The city’s smokers emitted a collective phlegmy cough of disgust last spring, when Mayor Gavin Newsom proposed and city leaders approved a 20-cent per-pack tax on cigarettes. Cigarette butts comprise an inordinate chunk of the detritus de-beautifying our pristine streets; hence the tax would pay for the time workers spend picking up said butts.
But this is the City That Knows How… to lose money when it taxes cigarettes. The city budgeted $4.5 million in revenues from the tax, but have collected only $300,000 thus far, while meanwhile paying workers and spending as if it would have $4.5 million. In a best case scenario, the city thinks it will collect about 25 percent of the taxes it expected to collect, according to a controller’s report.

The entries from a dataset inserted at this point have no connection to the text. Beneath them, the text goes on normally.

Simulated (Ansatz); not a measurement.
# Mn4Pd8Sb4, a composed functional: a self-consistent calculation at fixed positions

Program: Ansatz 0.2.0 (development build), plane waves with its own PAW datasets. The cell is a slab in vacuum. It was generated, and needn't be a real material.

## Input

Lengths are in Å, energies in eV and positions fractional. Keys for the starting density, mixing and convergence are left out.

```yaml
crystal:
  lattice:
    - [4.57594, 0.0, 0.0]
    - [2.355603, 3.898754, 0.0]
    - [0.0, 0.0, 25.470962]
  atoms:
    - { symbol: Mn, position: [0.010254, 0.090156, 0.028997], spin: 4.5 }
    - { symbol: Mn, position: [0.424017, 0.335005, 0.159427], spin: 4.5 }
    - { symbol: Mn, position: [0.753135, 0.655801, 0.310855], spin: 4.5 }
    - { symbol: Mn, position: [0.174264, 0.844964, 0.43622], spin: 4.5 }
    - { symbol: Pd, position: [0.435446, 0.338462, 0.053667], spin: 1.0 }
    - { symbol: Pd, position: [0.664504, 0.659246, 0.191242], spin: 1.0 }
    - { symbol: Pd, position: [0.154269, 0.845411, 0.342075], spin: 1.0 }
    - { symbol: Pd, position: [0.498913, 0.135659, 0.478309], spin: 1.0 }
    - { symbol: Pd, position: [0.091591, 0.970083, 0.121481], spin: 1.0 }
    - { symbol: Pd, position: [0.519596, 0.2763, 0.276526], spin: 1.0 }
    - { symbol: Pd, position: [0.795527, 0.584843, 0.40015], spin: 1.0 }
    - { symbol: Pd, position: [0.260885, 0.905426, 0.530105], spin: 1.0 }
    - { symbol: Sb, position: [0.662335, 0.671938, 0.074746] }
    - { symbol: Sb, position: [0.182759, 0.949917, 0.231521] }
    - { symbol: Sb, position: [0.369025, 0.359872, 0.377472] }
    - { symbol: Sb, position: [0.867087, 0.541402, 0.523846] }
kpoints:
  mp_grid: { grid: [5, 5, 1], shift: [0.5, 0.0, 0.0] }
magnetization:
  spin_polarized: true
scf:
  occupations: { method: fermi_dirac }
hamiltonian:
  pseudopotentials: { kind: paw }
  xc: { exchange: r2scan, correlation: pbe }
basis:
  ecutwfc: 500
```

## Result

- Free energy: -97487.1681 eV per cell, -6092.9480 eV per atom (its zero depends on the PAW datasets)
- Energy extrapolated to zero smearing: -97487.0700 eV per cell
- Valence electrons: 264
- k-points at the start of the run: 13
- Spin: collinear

Meaning? The city will have to use $3.4 million from its general fund — money that’s needed to pay for police, firefighter and recreation director salaries — to cover the difference in the cigarette abatement fund. That $3.4 million will be spread among six departments.
“I guess the city hasn’t collected as much as it expected,” said Supervisor John Avalos, chairman of the Budget & Finance committee.
Yes folks — the city has lost money on the cigarette tax.
The Treasurer/Tax Collector says it has only collected taxes from about 35 percent of city merchants, according to the report, meaning the outlook could become rosier by the end of the fiscal year in June.
A claim in San Francisco Superior Court contesting the fee — a precursor to a lawsuit — was also filed in January.